Firm nonutility purchase commitments for commodities total (in millions) $11.8 in 2011, $2.9 in 2012, $1.4 in 2013, zero in 2014 and 2015.  Firm nonutility commitments for transportation and storage capacity total (in millions) $4.2 in 2011, $4.1 in 2012, $3.8 in 2013, $1.8 in 2014, $0.8 in 2015, and $3.2 thereafter.

The Company’s regulated utilities have both firm and non-firm commitments to purchase natural gas, electricity, and coal as well as certain transportation and storage rights.  Costs arising from these commitments, while significant, are pass-through costs, generally collected dollar-for-dollar from retail customers through regulator-approved cost recovery mechanisms.

Corporate Guarantees
The Company issues corporate guarantees to certain vendors and customers of its wholly owned subsidiaries and unconsolidated affiliates.  These guarantees do not represent incremental consolidated obligations; rather, they represent parental guarantees of subsidiary and unconsolidated affiliate obligations in order to allow those subsidiaries and affiliates the flexibility to conduct business without posting other forms of collateral.  At December 31, 2010, corporate issued guarantees support a maximum of $25 million of ESG’s performance contracting commitments and warranty obligations and $29 million of other project guarantees described below.  In addition, the Company has approximately $75 million of other guarantees outstanding supporting other consolidated subsidiary operations, of which $51 million support the operations of Vectren Source, a wholly owned non-regulated retail gas marketer and $17 million represent letters of credit supporting other nonutility operations.  Guarantees issued and outstanding on behalf of unconsolidated affiliates approximated $3 million at December 31, 2010.  These guarantees relate primarily to arrangements between ProLiance and various natural gas pipeline operators.  The Company has not been called upon to satisfy any obligations pursuant to these parental guarantees and has accrued no significant liabilities related to these guarantees.

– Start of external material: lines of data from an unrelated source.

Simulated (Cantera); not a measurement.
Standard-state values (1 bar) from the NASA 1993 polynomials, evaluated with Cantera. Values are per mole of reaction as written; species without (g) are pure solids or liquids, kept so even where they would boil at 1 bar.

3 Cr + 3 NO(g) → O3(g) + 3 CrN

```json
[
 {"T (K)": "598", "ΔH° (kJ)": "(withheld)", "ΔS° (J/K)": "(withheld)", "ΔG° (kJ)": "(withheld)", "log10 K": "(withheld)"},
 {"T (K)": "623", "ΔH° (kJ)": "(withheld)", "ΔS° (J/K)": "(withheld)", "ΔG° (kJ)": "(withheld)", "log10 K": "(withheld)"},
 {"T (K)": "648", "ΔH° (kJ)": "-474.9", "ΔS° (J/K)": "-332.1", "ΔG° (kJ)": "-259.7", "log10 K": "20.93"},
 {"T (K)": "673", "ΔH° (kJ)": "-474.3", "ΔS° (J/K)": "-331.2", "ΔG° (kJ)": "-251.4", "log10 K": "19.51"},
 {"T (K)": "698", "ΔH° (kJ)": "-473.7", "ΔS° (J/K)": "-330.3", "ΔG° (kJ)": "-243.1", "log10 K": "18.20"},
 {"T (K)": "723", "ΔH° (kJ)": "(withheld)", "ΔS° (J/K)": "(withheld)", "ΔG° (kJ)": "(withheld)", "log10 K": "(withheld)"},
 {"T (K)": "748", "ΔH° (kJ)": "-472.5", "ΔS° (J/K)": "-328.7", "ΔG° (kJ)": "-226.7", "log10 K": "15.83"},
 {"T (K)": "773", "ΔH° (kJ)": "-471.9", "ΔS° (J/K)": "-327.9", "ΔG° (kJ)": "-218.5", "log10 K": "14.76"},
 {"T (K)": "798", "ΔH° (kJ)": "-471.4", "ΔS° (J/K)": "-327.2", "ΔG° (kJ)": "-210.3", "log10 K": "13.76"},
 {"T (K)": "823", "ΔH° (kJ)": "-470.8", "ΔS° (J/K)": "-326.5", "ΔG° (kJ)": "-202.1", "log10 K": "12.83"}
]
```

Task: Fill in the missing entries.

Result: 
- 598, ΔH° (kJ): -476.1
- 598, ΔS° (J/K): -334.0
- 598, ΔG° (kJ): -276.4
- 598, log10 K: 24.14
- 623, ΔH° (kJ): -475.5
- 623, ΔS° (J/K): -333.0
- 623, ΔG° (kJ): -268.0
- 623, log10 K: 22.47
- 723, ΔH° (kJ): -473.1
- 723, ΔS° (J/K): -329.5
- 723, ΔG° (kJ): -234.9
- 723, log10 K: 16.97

Performance Guarantees & Product Warranties
In the normal course of business, ESG, Miller, and other wholly owned subsidiaries issue performance bonds or other forms of assurance that commit them to timely install infrastructure, operate facilities, pay vendors or subcontractors, and/or support warranty obligations.  Based on a history of meeting performance obligations and installed products operating effectively, no significant liability or cost has been recognized for the periods presented.

Specific to ESG, in its role as a general contractor in the performance contracting industry, at December 31, 2010, there are 70 open surety bonds supporting future performance.  The average face amount of these obligations is $4.2 million, and the largest obligation has a face amount of $30.4 million. The maximum exposure of these obligations is less than these amounts for several factors, including the level of work already completed.  At December 31, 2010, over 57 percent of work was completed on projects with open surety bonds.  A significant portion of these commitments will be fulfilled within one year.  In instances where ESG operates facilities, project guarantees extend over a longer period.  In addition to its performance obligations, ESG also warrants the functionality of certain installed infrastructure generally for one year and the associated energy savings over a specified number of years.  The Company has no significant accruals for these warranty obligations as of December 31, 2010.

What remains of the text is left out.